Commissioned by the BBC

  • 3(pic).2+ca.32+bcl.2+cbn/4.3.3.1/2timp.3perc/pf/str
  • organ
  • 30 min

Programme Note

For sufficient reasons, pieces of music, like ships and people, must have names. That being so, my choice of a title was governed by the nature of the music I was trying to write, and by the need to discover its proper name. I wanted to write a work in which two complete and complex sound entities, organ and orchestra, would operate together, each on its own terms. Despite attempts during the nineteenth century to create organs which produced sounds analogous to orchestral timbres, the fact remains that, from the point of view of tonal properties, organ and orchestra are polar opposites. It is this essential 'dissonance of timbre' between them which led me to call the work Diaphony, a term used by medieval theorists to indicate elements which sound against one another; this seems to have been their term for what they considered to be harmonic dissonance.

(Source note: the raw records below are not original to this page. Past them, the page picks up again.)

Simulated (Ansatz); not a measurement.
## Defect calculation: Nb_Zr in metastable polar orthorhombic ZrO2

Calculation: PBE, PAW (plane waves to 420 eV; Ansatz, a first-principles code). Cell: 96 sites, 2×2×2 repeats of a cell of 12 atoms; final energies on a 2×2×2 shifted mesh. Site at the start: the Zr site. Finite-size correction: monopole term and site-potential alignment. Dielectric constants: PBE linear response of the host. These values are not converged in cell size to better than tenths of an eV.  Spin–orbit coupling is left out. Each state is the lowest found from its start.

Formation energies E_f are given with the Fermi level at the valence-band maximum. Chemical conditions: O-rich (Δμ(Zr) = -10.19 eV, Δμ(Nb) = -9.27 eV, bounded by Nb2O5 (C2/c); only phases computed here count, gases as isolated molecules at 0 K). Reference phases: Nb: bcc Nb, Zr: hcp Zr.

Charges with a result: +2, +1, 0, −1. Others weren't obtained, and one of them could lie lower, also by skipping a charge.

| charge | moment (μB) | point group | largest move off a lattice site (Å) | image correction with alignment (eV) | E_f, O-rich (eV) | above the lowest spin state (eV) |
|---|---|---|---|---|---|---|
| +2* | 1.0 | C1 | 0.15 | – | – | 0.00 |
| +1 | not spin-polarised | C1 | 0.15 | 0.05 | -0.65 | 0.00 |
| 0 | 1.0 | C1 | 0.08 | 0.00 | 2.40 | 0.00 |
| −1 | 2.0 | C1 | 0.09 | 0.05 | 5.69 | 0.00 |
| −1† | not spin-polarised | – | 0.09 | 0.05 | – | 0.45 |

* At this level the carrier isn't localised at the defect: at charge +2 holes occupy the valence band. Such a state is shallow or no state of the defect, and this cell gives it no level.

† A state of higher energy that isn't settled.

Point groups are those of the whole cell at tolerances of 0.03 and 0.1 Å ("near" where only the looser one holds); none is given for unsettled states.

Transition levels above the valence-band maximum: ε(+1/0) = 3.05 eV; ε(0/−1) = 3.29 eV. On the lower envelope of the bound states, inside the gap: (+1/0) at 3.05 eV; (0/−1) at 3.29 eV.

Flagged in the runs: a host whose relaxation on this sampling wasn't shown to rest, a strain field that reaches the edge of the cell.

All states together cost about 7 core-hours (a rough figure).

My interest in this medieval term further relates to the origin of the work, which was written with a view to performance in St Albans Abbey; the association of the organ with religious ceremony, together with the remarkable story of Alban himself, both played their part in the conception of the music. The brief first movement is based on two contrasting ideas, a fanfare-like figure and a pulsating pattern of repeated notes, which gradually interpenetrate one another. After a short silence the second movement begins; this is a set of variations, 18 in all. 11 are played by the orchestra and 7 by the organ, but in pursuit of the idea of their mutual independence they play them together, not in alternation. This means that the overlapping of differing kinds of music, initiated in the opening movement, is carried a stage further.

The result of this overlapping is twofold; organ and orchestra preserve their variational independence, but the result of their simultaneous activity is heard by the listener as a continuous process of transformation. At the beginning of the movement the individual variations are clearly defined, but as they become mixed together an overall increase of pace turns slow music into an allegro, and the allegro into a scherzo. Here the actual form of the music mirrors the acoustical implication of the title, being an analogy with the phenomenon of combination-tones - the process whereby the union of two different sounds will yield a third.

The abrupt emergence of the cadenza-like final movement from the gradual and cumulative development of the second represents a further extension of the relation between organ and orchestra. This time it is a question of alternation and opposition, since the three so-called Voluntaries played by the organ are interrupted by the orchestra. When the orchestra falls silent, the organ resumes the Voluntary at the point at which it was abandoned. The orchestral music is finally reduced to a single thread, a cello solo which leads to a final statement of the material which was the subject of the variation movement.

The score is dedicated to Stephen Plaistow.